Ray, Alan,
thanks for your replies.
We have tested the dump/restore procedure with a few smaller databases and it worked fine. We had a few smaller hiccups with the large database as it required a few modules and special tablespaces before it would start actually copying data. But not a real problem, a test-upgrade is currently running.
We will use this upgrade-cycle to systematically test and evaluate all upgrade options.
We have an "if-all-else-fails"-full plain dump that we just restored testwise. In this case to see performance but we regularly restore it to make sure it actually works. The file is compressed with rar. Packed size is about 100 GB, unpacked about 1 TB. Uncompressing alone on a decent machine (256GB Ram, 12 Core) took about 1 day. Importing via psql took about 12 hours (fsync off, wal_segments adjusted, etc.).
Currently we are running the direct pg_dump / pg_restore upgrade from a slave that we just took off wal-replication. As it is progressing i am expecting something in the 12-15 hour range.

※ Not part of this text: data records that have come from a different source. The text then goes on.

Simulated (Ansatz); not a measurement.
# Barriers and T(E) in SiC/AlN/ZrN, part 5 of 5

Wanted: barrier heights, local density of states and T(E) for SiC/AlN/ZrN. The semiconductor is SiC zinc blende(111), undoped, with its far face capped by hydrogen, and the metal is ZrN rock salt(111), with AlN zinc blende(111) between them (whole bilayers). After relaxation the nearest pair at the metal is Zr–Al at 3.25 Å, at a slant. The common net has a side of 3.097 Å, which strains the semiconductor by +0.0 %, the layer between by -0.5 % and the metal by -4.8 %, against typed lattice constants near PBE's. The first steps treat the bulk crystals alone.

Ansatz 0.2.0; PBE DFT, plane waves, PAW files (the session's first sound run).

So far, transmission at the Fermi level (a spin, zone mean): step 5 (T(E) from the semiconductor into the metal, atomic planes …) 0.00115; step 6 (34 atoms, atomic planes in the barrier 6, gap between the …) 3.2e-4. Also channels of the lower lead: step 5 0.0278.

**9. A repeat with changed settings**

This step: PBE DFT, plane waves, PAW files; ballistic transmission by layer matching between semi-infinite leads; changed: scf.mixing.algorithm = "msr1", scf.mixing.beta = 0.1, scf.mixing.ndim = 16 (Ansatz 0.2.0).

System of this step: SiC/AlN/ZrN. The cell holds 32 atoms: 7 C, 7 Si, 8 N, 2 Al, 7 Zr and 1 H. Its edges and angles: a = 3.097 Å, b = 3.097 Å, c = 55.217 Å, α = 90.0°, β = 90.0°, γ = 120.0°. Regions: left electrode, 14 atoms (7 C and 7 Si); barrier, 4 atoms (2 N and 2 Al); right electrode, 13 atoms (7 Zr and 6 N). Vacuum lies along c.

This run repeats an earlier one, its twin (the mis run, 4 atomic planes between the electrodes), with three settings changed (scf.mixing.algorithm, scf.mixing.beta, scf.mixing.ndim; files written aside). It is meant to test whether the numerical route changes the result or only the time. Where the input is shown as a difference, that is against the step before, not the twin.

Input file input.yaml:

Finally we will try the pg_upgrade-option on a test-slave. I expect that to be quite fast as it more or less just needs to copy the data once and correct/adjust system tables, if i am not mistaken. So that should take about as long as it takes to copy 1 TB of data plus the table-adjustments.
Fortunately we can use the weekend to freeze the database so the reduced-downtime that might be achieved by the slony-approach is not a true requirement and we can avoid the complexities of that approach.